Review of Madness Rules the Hour: Charleston, 1860 and the Mania for War, by Paul Starobin

16 Apr

Charleston, South Carolina has a rich past stretching back all the way to the 1600s and America’s early colonial era. No chapters in its long and storied saga, however, are more associated with the community’s history than its role in the secession of the Southern states and it serving as the backdrop to the opening shots of the Civil War. Indelible turning points in the nation’s past, they still resonate today as some of the most impactful events on the course of our nation’s development to occur in any American city. In Madness Rules the Hour, journalist Paul Starobin presents a month-by-month account of the pivotal year of 1860 which culminated with South Carolina’s decision of December 20, 1860 to leave the union in a gathering at Charleston’s Institute Hall. I recently had an opportunity to listen to an audiobook version of the title, originally released in 2017.

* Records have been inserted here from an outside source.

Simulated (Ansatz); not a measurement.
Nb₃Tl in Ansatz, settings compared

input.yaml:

Starobin’s steady, well-paced narrative explores why the South Carolina coastal city became a home for disunion sentiment and how the movement towards secession slowly gained momentum there. Particularly reliant on the institution of slavery for the production of the cotton exports which funded city government and provided income for the region’s elite, white Charlestonians were especially concerned with any developments that might curtail the labor system. The city was home to one of the largest concentrations of wealth in the South, and those who made their fortunes in cotton saw in any threat to slavery an implicit danger to their financial future. So, too, did middle and lower class white residents, who viewed any restrictions on slavery as restrictions on their own opportunity for economic advancement. With the possibility that a Republican might win the presidency, the tone and tenor of arguments for Southern independence—which had been bandied about for a decade previous with varying degrees of seriousness—increased in volume and urgency in Charleston.

Charleston and the state of South Carolina had a bit more experience with defiance of the federal government than many Southern regions by 1860. The state had single-handedly dared the president to enforce a hated tariff in the early 1830s, only backing down at the last moment when cooler heads prevailed. Yet the spark of disunion had been kindled, and it would burst into flames on occasion over the next quarter century at different points when attempts to control the spread of slavery gained traction in the nation’s capital.

In truth only a vocal minority actually believed that leaving the union would solve the region’s perceived problems, but it would have been hard to discern that in 1860. Powerful community leaders and vocal politicians steadily whipped listeners and readers into a frenzy over the course of the year, using such partisan newspapers at the Mercury as a mouthpiece and dominating discourse on the topic. Those who had reservations about the wisdom of secession learned to keep quiet in the emotional environment, and common sense seemed to be temporarily suspended. A potent mix of fearmongering, overconfidence, and persuasion combined to make disunion, with or without the full support of other slave-holding Southern states, seem a viable remedy for longstanding grievances.

The drama the book presents is punctuated by the Democratic Party convention held in the city in the spring of 1860, the event around which the entire story pivots. Hosting the nominating convention there was originally viewed as a way to mollify right-wing party members in the South who felt they no longer had a voice in the party platform. But in the end southern fire-eaters, with South Carolina politicians in the vanguard, determined to go their own way and break off from the party. The decision virtually guaranteed a victory in the presidential election by a sectional candidate. But the possibility seemed to only bolster the commitment to the dream of an independent South, as advocates of secession viewed such a result to be the final proof of designs to subjugate and ruin the region. Hence the election of Abraham Lincoln was less a shock than the expected end to an extended crisis.

Starobin guides readers through the story of how the idea of secession grew in popularity after the convention in an escalating drama which reaches a crescendo with the secession convention of December 1860. Numerous forgotten individuals, many largely unknown, are brought to light by the author, and the reverence many of them had for the eminent statesman from a previous generation, John C. Calhoun, is revealed. Along the way, readers get a better understanding of life in the town during the era for both its white and black residents. The book helps provide greater context and depth to South Carolina’s decision to leave the union than any account I have previously read, providing the complete backstory to a landmark event. It does not, thankfully, ever become bogged down in too much detail on any individual person or event. If there is any one thing I took away from Starobin’s account of the events leading to South Carolina’s secession, it is probably that it is a historical study in group dynamics, revealing how an action widely considered rash and ill-advised came to be viewed as the only rational response to political setbacks in a remarkably short period of time. Considering the tumult and dysfunction in our government today, that history lesson seems especially timely. If you have an interest in learning why and how secession occurred as it did, you will enjoy this book.